To start with I do apologise for coming to this at v6, I realise it's irritating to have push back at this late stage. This is more so my attempt to understand where this series -sits- so I can properly review it.
So please bear with me here :)
So, I remain very confused. This may just be a _me_ thing here :)
So let me check my understanding:
1. This series introduces this new THP deferred mode. 2. By 'follow-up' really you mean 'inspired by' or 'related to' right? 3. If this series lands before [1], commits 2 - 4 are 'undefined behaviour'.
In my view if 3 is true this series should be RFC until [1] merges.
If I've got it wrong and this needs to land first, we should RFC [1].
That way we can un-RFC once the dependency is met.
We have about 5 [m]THP series in flight at the moment, all touching at least vaguely related stuff, so any help for reviewers would be hugely appreciated thanks :)
On Wed, May 21, 2025 at 04:41:54AM -0600, Nico Pache wrote:
On Tue, May 20, 2025 at 3:43 AM Lorenzo Stoakes lorenzo.stoakes@oracle.com wrote:
On Wed, May 14, 2025 at 09:38:53PM -0600, Nico Pache wrote:
This series is a follow-up to [1], which adds mTHP support to khugepaged. mTHP khugepaged support is a "loose" dependency for the sysfs/sysctl configs to make sense. Without it global="defer" and mTHP="inherit" case is "undefined" behavior.
How can this be a follow up to an unmerged series? I'm confused by that.
Hi Lorenzo,
follow up or loose dependency. Not sure the correct terminology.

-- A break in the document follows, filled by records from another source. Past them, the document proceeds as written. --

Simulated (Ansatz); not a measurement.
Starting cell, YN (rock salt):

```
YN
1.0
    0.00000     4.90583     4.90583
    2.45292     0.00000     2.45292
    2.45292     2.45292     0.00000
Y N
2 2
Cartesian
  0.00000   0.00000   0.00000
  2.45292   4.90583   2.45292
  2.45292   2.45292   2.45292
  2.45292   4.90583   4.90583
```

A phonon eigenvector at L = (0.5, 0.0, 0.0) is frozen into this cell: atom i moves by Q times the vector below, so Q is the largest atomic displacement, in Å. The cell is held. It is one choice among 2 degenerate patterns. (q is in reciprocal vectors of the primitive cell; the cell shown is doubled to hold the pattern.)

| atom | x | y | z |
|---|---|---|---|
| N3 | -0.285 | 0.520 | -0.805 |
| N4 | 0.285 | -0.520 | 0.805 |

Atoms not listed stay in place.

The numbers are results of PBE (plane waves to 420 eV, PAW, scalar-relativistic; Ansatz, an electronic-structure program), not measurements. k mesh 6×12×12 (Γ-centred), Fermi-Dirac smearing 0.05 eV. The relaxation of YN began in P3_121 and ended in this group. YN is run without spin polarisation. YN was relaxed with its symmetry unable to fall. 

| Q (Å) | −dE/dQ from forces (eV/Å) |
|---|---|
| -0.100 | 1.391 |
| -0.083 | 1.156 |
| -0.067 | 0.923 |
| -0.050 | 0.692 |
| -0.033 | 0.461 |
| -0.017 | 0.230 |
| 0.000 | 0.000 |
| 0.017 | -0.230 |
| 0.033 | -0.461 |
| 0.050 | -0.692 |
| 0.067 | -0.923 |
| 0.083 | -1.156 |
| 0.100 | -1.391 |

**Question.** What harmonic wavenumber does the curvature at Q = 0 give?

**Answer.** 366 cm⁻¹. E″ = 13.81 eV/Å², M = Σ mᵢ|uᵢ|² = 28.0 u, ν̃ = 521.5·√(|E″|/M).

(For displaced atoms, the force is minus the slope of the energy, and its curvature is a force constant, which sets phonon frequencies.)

See above. Let's nail this down please.
Either way, as I was developing this as a potential solution for the THP internal fragmentation issue, upstream was working on adding mTHPs. By adding a new THP sysctl entry I noticed mTHP would now be missing the same entry. Furthermore I was told mTHP support for khugepaged was a desire, so I began working on it in conjunction. So given the undefined behavior of defer globally while any mix of mTHP settings, it became dependent on the khugepaged support. Either way patch 1 of this series is the core functionality. The rest is to fill the undefined behavior gap.
And you're saying that you're introducing 'undefined behaviour' on the assumption that another series which seems to have quite a bit of discussion let to run will be merged?
This could technically get merged without the mTHP khugepaged changes, but then the reviews would probably all be pointing out what I pointed out above. Chicken or Egg problem...
While I'd understand if this was an RFC just to put the idea out there, you're not proposing it as such?
Nope we've already discussed this in both the MM alignment and thp upstream meetings, no one was opposing it, and a lot of testing was done-- by me, RH's CI, and our perf teams. Ive posted several RFCs before posting a patchset.
Unless there's a really good reason we're doing this way (I may be missing something), can we just have this as an RFC until the series it depends on is settled?
Hopefully paragraph one clears this up! They were built in conjunction, but posting them as one series didn't feel right (and IIRC this was also discussed, and this was decided).
'This was also discussed and this was decided' :)
I'm guessing rather you mean discussion was had with other reviewers and of course our earstwhile THP maintainer David, and you guys decided this made more sense?
Obviously upstream discussion is what counts, but as annoying as it is, one does have to address the concerns of reviewers even if late to a series (again, apologies for this).
So, to be clear - I'm not intending to hold up or block the series, I just want to understand how things are, this is the purpose here.
Thanks!
We've seen cases were customers switching from RHEL7 to RHEL8 see a significant increase in the memory footprint for the same workloads.
Through our investigations we found that a large contributing factor to the increase in RSS was an increase in THP usage.
For workloads like MySQL, or when using allocators like jemalloc, it is often recommended to set /transparent_hugepages/enabled=never. This is in part due to performance degradations and increased memory waste.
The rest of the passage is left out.